Flying the coop

It was a disquieting calm, like that which lies upon the land just before a storm breaks. It was only a short time after becoming involved in the rehabilitation of wildlings that I learned to brace myself for a crisis whenever things appeared to be going smoothly and serenely. So, despite the tranquillity of the lovely late afternoon, I was prepared for anything. Or was I?

Emerging from our wildlife shelter, where new ceilings were being installed in the floor-to-rafters pens, I was met by a man carrying an injured Cooper's hawk. The bird had been picked up by the roadside, an apparent traffic victim.

While I was settling the bewildered creature in a cage prepared for him, he decided to share his pain with me by clutching my bare fingers in his sharp talons. I was struggling to remove the talons gently from my flesh when a noisy commotion broke out at the far end of the shelter. The Canada goose and his three domestic penmates were honking and flapping their wings wildly. Their attention was riveted on a lively scuffle taking place above the newly installed ceiling along the corridor.

Leaving the hawk unattended, I ran over to find our two large roosters had flown from their ceilingless pens and were battling it out among the rafters. Just as I arrived on the scene, the old red chanticleer plopped into the pen containing Vixen, the fox who was occupying another topless enclosure. Before I rushed through the door of the pen, the huge black rooster had also plummeted into the pen to continue his go-round with Old Red. The fox was so surprised by her impromptu visitors, she seemed frozen in her tracks. Then she attempted to get into the act, only to be attacked by both roosters.

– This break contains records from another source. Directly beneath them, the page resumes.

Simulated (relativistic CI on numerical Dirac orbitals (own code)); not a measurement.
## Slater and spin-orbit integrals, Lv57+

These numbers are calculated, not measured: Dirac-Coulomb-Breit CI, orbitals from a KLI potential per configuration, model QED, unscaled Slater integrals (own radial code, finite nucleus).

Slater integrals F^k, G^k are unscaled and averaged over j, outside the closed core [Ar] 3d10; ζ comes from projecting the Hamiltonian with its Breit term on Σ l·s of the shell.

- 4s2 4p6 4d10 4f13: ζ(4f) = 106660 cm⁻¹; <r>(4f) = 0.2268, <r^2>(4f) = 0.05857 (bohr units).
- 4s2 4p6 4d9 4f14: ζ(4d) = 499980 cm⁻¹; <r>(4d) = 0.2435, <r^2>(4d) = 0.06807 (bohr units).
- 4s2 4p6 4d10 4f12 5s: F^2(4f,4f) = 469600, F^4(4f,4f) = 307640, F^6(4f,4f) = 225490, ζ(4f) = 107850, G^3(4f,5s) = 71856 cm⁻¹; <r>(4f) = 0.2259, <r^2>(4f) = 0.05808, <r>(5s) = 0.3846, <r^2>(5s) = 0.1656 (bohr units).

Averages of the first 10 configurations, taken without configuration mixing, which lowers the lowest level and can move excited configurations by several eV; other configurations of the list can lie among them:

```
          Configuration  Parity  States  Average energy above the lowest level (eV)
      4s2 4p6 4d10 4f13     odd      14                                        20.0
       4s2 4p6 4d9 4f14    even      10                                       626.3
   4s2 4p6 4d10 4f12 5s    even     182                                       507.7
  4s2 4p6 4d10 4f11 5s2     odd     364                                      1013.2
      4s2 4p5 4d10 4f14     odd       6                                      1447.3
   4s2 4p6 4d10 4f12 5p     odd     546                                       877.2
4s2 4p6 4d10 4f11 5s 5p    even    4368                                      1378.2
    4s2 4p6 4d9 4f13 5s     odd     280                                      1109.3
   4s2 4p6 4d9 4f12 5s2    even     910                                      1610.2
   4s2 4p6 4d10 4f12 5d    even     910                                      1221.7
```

In my haste to break up the fray, I had left the door of the pen wiiiiiiiide open. Vixen quickly discovered my error, and went dusting down the long corridor and out the door of the shelter. Aware that two rabbits and several peacocks were freely roaming outside, I left the roosters to their exercise while I raced off in pursuit of the fox. Each bound I took was accompanied by my loud shrieks, which I hoped would warn the peacocks and rabbits, or frighten the fox away from them.

Just as I streaked through the doorway for the shelter, Husband John drove into the yard and my neighbor came panting up the hill on foot, breathlessly asking who was being murdered! While I was incoherently babbling what had happened, I saw the fox taking to the woods with two peacocks hot on her heels. Although our peacocks unravel at the sight of a butterfly, chipmunk, or small bird, they'll attack such large creatures as cats, raccoons, skunks . . . and foxes.

As I expressed my concern for the rabbits, Husband John assured me the fox would never return - that she had ''gone over the hill'' for good. Knowing Vixen , I had my doubts about those assurances.

After guiding the young peacocks back into the shelter, I came outside to find the happily panting fox and the composed but curious rabbits staring at each other across the driveway. When Vixen saw me, she began trotting close to me, tail wagging like that of a pleased puppy. It was no problem to retrieve her and return her to the shelter. She looked relieved when she was settled in familiar surroundings, and began shaping a nest in the piled straw in a corner of her pen.

It was then I began to check the other participants of the fracas. Surprisingly, the roosters were in their own pens. The black one was grumbling deep in his throat as he rearranged his ruffled plumage. Although the red fellow wasn't bleeding, his comb drooped crazily over one eye. The two peacocks, after pursuing the fox into the woods and straggling back into the shelter, had earned their thoroughly bushed look.

The shelter's feathered occupants clucked, quacked, honked and chirped as they discussed the exciting incident they had witnessed - or been involved in. Then, as their conversations melted into sleepy sounds, a calm settled over the hill. You could almost say, a disquieting sort of calm.